A one-man crusade to cope with higher energy costs.
When I go on my daily four-mile walk and see a penny lying on the ground, I pick it up. Scottish habits die hard, even when your family has been in America for over 300 years.
Recently here in Arlington, Va., the lowly penny became symbolic. For the first time, it now costs one cent to draw a gallon of water out of the tap in your home. Yes, even water prices are going up fast. Enjoy a long shower? That'll now be 40 cents. Wash your car? Fifty cents. Water the lawn for an hour? Two dollars.
Gasoline, airplane tickets, cooking oil, bread, and now, water – sometimes it seems that the price of everything is headed for the moon.
But you can do something about it.
My concern about higher prices started three years ago. That was when I wrote a series of articles for the Monitor about future supplies of energy. The outlook was glum then, and looks even glummer today.

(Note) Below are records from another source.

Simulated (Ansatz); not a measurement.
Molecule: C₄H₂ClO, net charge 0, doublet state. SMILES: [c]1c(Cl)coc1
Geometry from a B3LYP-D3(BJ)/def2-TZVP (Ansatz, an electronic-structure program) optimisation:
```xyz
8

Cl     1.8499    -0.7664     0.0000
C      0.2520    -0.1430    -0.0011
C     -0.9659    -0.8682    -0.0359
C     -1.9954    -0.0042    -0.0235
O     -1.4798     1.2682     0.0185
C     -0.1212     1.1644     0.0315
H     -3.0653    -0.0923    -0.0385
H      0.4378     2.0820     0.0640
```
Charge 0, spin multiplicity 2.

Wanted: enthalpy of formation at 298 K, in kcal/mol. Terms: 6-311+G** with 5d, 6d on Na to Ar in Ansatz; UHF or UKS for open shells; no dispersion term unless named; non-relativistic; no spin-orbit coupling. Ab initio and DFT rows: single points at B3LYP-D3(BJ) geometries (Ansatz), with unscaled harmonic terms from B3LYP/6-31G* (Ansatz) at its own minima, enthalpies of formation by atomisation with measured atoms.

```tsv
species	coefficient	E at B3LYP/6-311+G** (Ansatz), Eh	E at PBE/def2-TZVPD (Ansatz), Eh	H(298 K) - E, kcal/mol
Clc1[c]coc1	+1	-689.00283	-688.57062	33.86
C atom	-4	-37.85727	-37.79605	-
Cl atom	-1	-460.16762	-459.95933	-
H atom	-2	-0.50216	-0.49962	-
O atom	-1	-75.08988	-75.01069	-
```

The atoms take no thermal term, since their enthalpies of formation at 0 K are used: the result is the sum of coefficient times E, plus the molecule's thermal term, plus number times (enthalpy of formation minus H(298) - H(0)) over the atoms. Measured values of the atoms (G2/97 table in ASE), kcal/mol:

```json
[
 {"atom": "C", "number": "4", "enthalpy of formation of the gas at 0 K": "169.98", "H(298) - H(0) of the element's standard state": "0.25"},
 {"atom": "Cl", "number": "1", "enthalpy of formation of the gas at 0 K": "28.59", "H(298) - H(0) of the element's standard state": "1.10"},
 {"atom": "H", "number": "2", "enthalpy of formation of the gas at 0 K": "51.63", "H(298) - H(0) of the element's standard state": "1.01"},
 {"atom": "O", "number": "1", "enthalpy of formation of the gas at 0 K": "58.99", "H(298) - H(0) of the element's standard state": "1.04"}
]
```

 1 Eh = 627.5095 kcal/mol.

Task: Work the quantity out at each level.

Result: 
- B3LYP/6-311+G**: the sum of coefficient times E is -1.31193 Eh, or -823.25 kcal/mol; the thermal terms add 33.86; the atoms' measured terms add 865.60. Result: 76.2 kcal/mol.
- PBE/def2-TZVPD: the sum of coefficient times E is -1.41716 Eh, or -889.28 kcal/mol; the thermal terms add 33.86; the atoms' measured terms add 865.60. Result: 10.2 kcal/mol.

So in the past three years, I've come up with several things that helped me deal with rising energy and utility costs. Among my most effective tools (no joke!):
A piece of strong cord.
A collection of buckets.
A knob that says "Hot" and "Cold."
A well-trained right foot.
The specific problem that motivated this energy crusade was the rising price of natural gas. Prices zoomed from 54 cents per 100 cubic feet in 2002 to 95 cents in 2005. Now it's $1.04.
At first I did things that experts recommend. I boosted the insulation in my attic from four inches to 16 inches. I put in 14 new double-paned windows with argon gas insulator.
When the first winter arrived, I was really excited. I thought my energy bill would fall faster than the 2008 stock market. But my gas bill hardly budged.
As the months went by, prices went higher, and my bill went up. Nothing seemed to help.
Then came my first breakthrough. And I can thank the Arlington County government for the inspiration. The county announced that to pay for costly new sewer projects, the combined sewer-water charges were rising to more than one cent for every gallon of water, even if it were used to irrigate lawns.
I thought: Maybe those deep baths and long showers I enjoyed should go. And maybe the water didn't have to be so hot.